The dramatic function of Purcell’s music within Thomas Betterton’s extravagant adaptation of A Midsummer Night’s Dream is not as tenuous as often assumed. Nevertheless, it makes sense that Paul McCreesh and Christopher Suckling’s edition of a concert version aims to fashion ‘a convincing musical narrative, despite the music being dislocated from much of its original theatrical context’. The use of low pitch (A=392Hz) enables idiomatic high tenors on ‘countertenor’ parts; a continuo group of several theorbos, guitar and harpsichord varies in combinations to accompany singers without bowed bass violin; and an equally balanced dozen-strong string band has bass violins on the lowest part instead of cellos (no anachronistic double basses, and seldom plucked continuo). Those used to bigger bass-driven sonorities might need to acclimatise to the airy climes of the opening Prelude but the articulation and texture of Purcell’s string-writing in the hushed Rondeau (played with cultured inégales) also benefits from French-style bow holds and unwound gut strings set up with equal tension.

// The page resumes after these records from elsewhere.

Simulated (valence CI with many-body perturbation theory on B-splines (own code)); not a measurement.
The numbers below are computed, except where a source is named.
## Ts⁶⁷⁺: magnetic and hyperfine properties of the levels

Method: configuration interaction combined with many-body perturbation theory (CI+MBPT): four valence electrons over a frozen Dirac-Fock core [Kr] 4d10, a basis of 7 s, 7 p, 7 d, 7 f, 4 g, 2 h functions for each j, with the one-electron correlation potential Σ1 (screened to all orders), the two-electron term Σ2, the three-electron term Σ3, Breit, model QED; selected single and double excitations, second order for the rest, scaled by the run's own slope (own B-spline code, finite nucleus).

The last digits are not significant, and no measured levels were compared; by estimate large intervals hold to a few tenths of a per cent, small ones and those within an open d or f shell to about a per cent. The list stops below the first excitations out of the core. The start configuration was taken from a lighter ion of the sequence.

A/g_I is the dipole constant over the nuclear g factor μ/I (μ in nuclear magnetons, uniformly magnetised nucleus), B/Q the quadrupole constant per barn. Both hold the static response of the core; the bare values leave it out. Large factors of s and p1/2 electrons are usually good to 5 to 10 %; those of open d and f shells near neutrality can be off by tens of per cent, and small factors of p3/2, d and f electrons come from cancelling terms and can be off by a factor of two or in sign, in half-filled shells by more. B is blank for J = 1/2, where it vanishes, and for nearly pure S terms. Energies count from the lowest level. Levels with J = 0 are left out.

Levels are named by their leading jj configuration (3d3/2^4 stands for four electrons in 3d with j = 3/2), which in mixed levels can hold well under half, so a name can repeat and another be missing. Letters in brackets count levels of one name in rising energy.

The flexible interactions between nine soloists (with three additional singers in choruses) is impeccable – such as the free-flowing conversation between Ashley Riches’s genteel Drunken Poet (not a lager lout on the rampage) and fairies teasing without malice. The comedy has the atmosphere of a sly wink rather than a bold farce, and the spell cast for the mediocre bard to ‘sleep till break of day’ has soft compassion. The Masque of Night sustains an exquisite mood for Titania’s enchanted slumber: Carolyn Sampson’s beguiling Night is accompanied weightlessly by muted violins and violas, Anna Dennis’s Mystery has intimacy and discretion, Jeremy Budd’s mellifluous Secrecy is partnered sweetly with a pair of recorders, and Sleep is whispered spellbindingly by Riches (the chorus ‘Hush, no more’ exploits silences unerringly).

‘If love’s a sweet passion’ is a refined duet between Dennis and James Way, with sensitive choral refrains. Sampson’s gossamer-like ‘Ye gentle spirits of the air’ is accompanied with imagination and tact by harpsichordist Jan Waterfield, whereas the comic duet for the Mummerset haymakers Coridon (Riches) and Mopsa (Charles Daniels) has plenty of flirtatious sauciness. Mhairi Lawson’s acerbic ‘When I have often heard young maids complaining’ is feisty rather than melancholic. The Masque of the Seasons in celebration of Oberon’s birthday is by turns articulate, relaxed (Rowan Pierce’s Spring), bucolic (Budd’s high tenor Summer introduced by chuckling oboes), commanding (Roderick Williams’s declamatory Winter), and splendid (the trumpet-festooned choruses).

Sampson’s heart-rending singing of the Plaint (relocated as an interlude between Acts 4 and 5) is a sublimely attuned dialogue with Christopher Palameta’s soulful oboe. Jean-François Madeuf’s silver trumpet (without modern vent holes) spars suavely with Budd in ‘Thus the gloomy world’ (its rapturous middle section recalling humankind’s state of innocence is judged perfectly), and also provides a jubilant platform for Lawson’s brilliant ‘Hark the echoing air’. The Chaconne for the Chinese dancers, repositioned after the final chorus in praise of Hymen, is played with swaying sophistication. Even if a splash more extrovert energy and tauter speeds here and there might have yielded more theatrical fizz, McCreesh’s labour of love has abundant nuances and transcendent beauty.